Moore said that during another phone call shortly after that he was presumably referring to the so-called Islamic State group when he told Haddadi, “None of this is what I wanted or expected”.

In an interview with television broadcaster France 3, Haddadi said that she only wanted to help her son “as any mother would have done”, so he would have enough money to eat and take care of himself.

In August 2016, months after Abbes’s last phone call from Syria, Haddadi received an anonymous phone call from a man telling her that her son had died a martyr.

"I'm not worried but angry," Haddadi told Le Parisien. “I lost my son. That day, it was as if my heart had been torn out. Now I find myself facing court. I’m already down on the ground and they’re still kicking me.”

"Unfair" and "unfounded"

Haddadi has persistently maintained that the charges against her are “unfair” and “unfounded”, and has denied having any connection with “these criminals”.

“She was aware that her son had developed radicalised views after serving prison time in France in 2014,” says Moore. “She claims to have alerted authorities but said that they failed to follow up her complaint.”

The French prosecutor’s office is likely to apply the full extent of the law in the trial against Haddadi and her fellow accused to dissuade other families from helping relatives close to extremist organisations.

Moore says that the case throws a spotlight on the plight of parents and family of jihadists from France and other European countries.
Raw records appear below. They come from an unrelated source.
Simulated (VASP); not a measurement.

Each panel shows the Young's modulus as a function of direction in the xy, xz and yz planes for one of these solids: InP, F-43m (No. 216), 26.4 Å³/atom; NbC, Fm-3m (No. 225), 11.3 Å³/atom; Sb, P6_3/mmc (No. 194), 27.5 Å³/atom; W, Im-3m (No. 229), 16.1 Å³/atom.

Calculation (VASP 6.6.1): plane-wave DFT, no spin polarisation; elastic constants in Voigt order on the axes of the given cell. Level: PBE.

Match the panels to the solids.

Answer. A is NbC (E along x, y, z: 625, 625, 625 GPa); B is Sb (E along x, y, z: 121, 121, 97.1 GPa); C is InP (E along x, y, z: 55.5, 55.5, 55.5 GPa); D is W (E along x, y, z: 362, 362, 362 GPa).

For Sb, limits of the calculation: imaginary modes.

In France, voices similar to Haddadi’s are starting to speak out. And they’re wanting to be heard at a time when increasing numbers of people, former jihadist fighters and others linked to terrorism, are returning to Europe as the IS group loses more territory in Iraq and Syria.

“The authorities are scratching their heads as to how the justice system, how the prison system, can deal with this and as to what we can learn from these people about what led them down the path to extremism,” says Moore.